Finding the nearest value and return the index of array in Python

Question

I found this post: Python: finding an element in an array

and it's about returning the index of an array through matching the values.

On the other hand, what I am thinking of doing is similar but different. I would like to find the nearest value for the target value. For example I am looking for 4.2 but I know in the array there is no 4.2 but I want to return the index of the value 4.1 instead of 4.4.

What would be the fastest way of doing it?

I am thinking of doing it the old way like how I used to do it with Matlab, which is using the array A where I want to get the index from to minus the target value and take the absolute of it, then select the min. Something like this:-

[~,idx] = min(abs(A - target))

That is Matlab code but I am newbie in Python so I am thinking, is there a fast way of doing it in Python?

Thank you so much for your help!

Answer 1

This is similar to using bisect_left, but it'll allow you to pass in an array of targets

def find_closest(A, target):
    #A must be sorted
    idx = A.searchsorted(target)
    idx = np.clip(idx, 1, len(A)-1)
    left = A[idx-1]
    right = A[idx]
    idx -= target - left < right - target
    return idx

Some explanation:

First the general case: idx = A.searchsorted(target) returns an index for each target such that target is between A[index - 1] and A[index]. I call these left and right so we know that left < target <= right. target - left < right - target is True (or 1) when target is closer to left and False (or 0) when target is closer to right.

Now the special case: when target is less than all the elements of A, idx = 0. idx = np.clip(idx, 1, len(A)-1) replaces all values of idx < 1 with 1, so idx=1. In this case left = A[0], right = A[1] and we know that target <= left <= right. Therefor we know that target - left <= 0 and right - target >= 0 so target - left < right - target is True unless target == left == right and idx - True = 0.

There is another special case if target is greater than all the elements of A, In that case idx = A.searchsorted(target) and np.clip(idx, 1, len(A)-1) replaces len(A) with len(A) - 1 so idx=len(A) -1 and target - left < right - target ends up False so idx returns len(A) -1. I'll let you work though the logic on your own.

For example:

In [163]: A = np.arange(0, 20.)

In [164]: target = np.array([-2, 100., 2., 2.4, 2.5, 2.6])

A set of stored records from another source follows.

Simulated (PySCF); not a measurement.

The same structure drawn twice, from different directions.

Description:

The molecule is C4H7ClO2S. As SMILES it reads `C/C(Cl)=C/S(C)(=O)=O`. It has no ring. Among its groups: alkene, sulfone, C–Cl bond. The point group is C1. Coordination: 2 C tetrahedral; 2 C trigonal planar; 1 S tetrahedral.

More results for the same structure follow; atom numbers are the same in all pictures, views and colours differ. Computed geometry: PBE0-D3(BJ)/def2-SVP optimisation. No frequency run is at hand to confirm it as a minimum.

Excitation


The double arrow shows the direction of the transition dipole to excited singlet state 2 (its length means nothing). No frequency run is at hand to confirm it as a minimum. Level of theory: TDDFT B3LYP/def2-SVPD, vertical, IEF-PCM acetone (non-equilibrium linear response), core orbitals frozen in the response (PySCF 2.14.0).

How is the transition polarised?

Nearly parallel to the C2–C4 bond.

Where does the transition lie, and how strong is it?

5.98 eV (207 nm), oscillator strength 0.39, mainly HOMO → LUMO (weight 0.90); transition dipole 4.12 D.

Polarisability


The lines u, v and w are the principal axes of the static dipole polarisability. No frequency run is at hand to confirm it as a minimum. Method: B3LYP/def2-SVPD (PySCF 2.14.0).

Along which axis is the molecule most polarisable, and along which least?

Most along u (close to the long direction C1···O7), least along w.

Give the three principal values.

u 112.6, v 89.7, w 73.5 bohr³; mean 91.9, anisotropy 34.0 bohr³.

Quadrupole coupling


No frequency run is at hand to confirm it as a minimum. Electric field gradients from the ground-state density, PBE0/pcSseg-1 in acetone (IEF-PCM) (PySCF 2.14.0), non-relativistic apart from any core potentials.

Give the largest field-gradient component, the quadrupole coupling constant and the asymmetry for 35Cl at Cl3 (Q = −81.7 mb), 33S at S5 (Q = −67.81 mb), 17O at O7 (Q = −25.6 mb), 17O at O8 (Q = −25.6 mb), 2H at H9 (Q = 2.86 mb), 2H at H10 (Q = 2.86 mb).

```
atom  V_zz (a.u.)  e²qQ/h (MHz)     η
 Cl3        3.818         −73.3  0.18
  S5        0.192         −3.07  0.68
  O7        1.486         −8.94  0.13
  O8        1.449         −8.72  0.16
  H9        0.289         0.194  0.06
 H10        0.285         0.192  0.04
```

In [165]: find_closest(A, target)
Out[165]: array([ 0, 19,  2,  2,  3,  3])

Answer 2

The corresponding Numpy code is almost the same, except you use numpy.argmin to find the minimum index.

idx = numpy.argmin(numpy.abs(A - target))

Answer 3

Well, more than 2 years have gone by and I have found a very simple implementation from this URL in fact: Find nearest value in numpy array

The implementation is:

def getnearpos(array,value):
    idx = (np.abs(array-value)).argmin()
    return idx   

Cheers!!